A large number of people in prison is not in itself a bad thing. The best cure for recidivism is capital punishment, but long prison terms at least delay it.
the dirty little secret is that petty crimes don’t go to a jury but usually the perpetrator is offered a plea bargain for a lesser charge. One of the favorite charges is drug related crime, which are easier to prove (when drugs are found on a guy) than going to court and getting someone to testify against them for the real crime of assualt and battery or theft (especially since often these witnesses fear retaliation and don’t show up).
The headline question is obviously loaded. The question implies the answer that the population is too large.
There should be no discussion of this issue until the form of the question is agreed on. The proper question in my opinion is, Is the prison population of the US as large as it needs to be?
I also have to think of the decision made in the 60s that mental institutions were bad. As a result “insane asylums” were closed and all the crazies were let go on the streets.
We now have a huge potion of the prison population that can only be described as mentally ill.
This is also the problem we are dealing with right now with mentally illl people getting fire arms. The laws changed so that no matter how whacked out a person is ... no matter how obviously unhinged .... you cannot be taken in until you commit a crime.
Adam Lanza, a raving maniac, had he lived, would now be in the prison population. So we have fewer lunatic asylums and much larger prisons IMO.

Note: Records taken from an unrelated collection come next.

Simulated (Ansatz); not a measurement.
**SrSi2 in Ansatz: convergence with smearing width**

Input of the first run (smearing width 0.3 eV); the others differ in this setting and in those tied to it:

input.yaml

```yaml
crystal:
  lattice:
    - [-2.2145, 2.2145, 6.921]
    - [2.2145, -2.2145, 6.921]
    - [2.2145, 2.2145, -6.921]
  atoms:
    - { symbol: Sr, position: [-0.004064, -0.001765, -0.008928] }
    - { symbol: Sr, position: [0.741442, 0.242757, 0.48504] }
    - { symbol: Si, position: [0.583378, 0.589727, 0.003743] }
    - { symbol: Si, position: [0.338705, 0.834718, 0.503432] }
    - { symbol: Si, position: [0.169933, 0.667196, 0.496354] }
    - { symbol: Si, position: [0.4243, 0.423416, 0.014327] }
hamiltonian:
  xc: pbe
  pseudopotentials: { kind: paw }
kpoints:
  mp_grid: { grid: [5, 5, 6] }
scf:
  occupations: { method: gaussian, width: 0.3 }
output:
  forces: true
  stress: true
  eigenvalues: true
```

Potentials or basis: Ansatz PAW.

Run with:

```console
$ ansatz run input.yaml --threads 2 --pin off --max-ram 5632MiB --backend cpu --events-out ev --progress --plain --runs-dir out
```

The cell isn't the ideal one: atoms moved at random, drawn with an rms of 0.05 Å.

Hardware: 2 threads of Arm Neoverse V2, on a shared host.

It makes for a handy argument (”if we’d only legalize drugs our prisons would be half as full”) but it makes as much sense as so many other arguments made in the political arena - pick your favorite one - you can raise revenue by raising taxes, if guns were illegal criminals would gladly give them up, welfare doesn’t create a dependency class, if we only gave up our weapons our enemies would give up theirs etc. etc.
All basically examples of sophomoric thinking.
...So when you hear of nonviolent offenders remember some just didn't get caught or found guilty of being violent..."
Fixed it. ;)
Would a real war on drugs carried out by our armed forces happen only on foreign soil, or also in the USA?